Working with the veteran leg-breaker Sue (Louis Mandylor), French spends his first weekend running around LA after various parties.
As the pair learn to work together, they realise that they are pawns in a power play between their employer and other parties...
Despite dabbling in the genre with the Marine franchise, I am still finding my way into DTV action films. It is a little embarrassing, considering how much of this blog is taken up with action movies, that I still have not done a deep dive.
Like many genres in the age of streaming, the lo-fi urban action picture has migrated from the big screen to the DTV market, where stars like Scott Adkins have succeeded in keeping the genre alive, with a focus on real stunts and violence.
One of the leading lights of the genre, Adkins has been on my radar for years, but I did not find a way into his filmography until I spied The Debt Collector on Netflix.
A hard-nosed 'buddy' movie in the no-frills, brutal style of Walter Hill and Don Siegel, The Debt Collector is a tight little action movie that does not aim high, but achieves all it sets out to, with a no-nonsense style and a welcome sense of humour.
While it is not an action comedy, there is a vein of sardonic wit running through the movie that makes its cheese and tough-guy posturing more bearable, with the movie's various set pieces acting as literal punchlines.
I have not seen Adkins in many things - I think the only one of his star vehicles that I made it the whole way through was the first Ninja movie. It was fine, but I did not have any desire to check out more.
As French, Adkins gets to straddle the everyman and the superhuman - he has a skillset that makes him formidable, but he has no experience with the LA underworld, and has to rely on a series of painful encounters with Sue to figure out how to navigate it. Adkins was a bit too wooden in Ninja, but that was a decade ago, and in this movie, with his natural accent, he is far more relaxed, and shows far more range as the rookie collector.
As his mentor/partner/insult trading partner, Louis Mandylor (most famous for his role in My Big Fat Greek Wedding), does the emotional heavy lifting as a gangster struggling to pull himself together and find some measure of redemption. He also possesses a rugged, brute physicality which provides a neat compliment to Adkins' athleticism.
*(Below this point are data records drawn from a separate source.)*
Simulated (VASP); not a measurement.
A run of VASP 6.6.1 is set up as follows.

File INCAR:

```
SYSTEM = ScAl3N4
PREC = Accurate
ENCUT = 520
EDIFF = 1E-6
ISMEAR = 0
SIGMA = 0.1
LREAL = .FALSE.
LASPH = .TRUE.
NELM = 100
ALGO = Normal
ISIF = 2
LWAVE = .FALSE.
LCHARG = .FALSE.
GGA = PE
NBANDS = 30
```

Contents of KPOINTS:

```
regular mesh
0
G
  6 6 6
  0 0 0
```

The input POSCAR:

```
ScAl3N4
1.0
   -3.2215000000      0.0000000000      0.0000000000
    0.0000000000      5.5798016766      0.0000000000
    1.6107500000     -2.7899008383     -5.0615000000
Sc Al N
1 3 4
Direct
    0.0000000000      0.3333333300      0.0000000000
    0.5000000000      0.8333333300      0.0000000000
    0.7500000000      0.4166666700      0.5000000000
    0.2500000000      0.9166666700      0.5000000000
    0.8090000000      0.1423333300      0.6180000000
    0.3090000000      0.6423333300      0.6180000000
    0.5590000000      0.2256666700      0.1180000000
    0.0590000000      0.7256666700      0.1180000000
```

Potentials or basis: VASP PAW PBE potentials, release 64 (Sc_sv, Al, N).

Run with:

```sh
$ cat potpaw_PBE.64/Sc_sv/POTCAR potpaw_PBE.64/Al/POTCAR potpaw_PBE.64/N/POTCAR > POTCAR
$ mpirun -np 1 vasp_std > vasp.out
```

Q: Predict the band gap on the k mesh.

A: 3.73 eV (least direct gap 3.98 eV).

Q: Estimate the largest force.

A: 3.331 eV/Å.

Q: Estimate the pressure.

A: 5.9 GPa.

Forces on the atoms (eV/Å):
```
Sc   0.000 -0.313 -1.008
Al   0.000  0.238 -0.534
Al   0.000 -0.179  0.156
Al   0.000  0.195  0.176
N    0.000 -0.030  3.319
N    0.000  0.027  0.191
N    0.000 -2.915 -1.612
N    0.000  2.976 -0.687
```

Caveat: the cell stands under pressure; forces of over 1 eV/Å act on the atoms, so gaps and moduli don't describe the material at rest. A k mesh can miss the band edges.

The story is pretty rote, but is peppered with a couple of weird characters and enjoyable set pieces. Jesse V. Johnson shoots the whole thing with a steady hand, and a some visual wit to season the brutal action. It is a good-looking movie, and has some decent location work.
On the basis of The Debt Collector, I am keen to check out some more of Scott Adkins' work. If you are in the mood for an efficient action flick, you could do worse than check it out.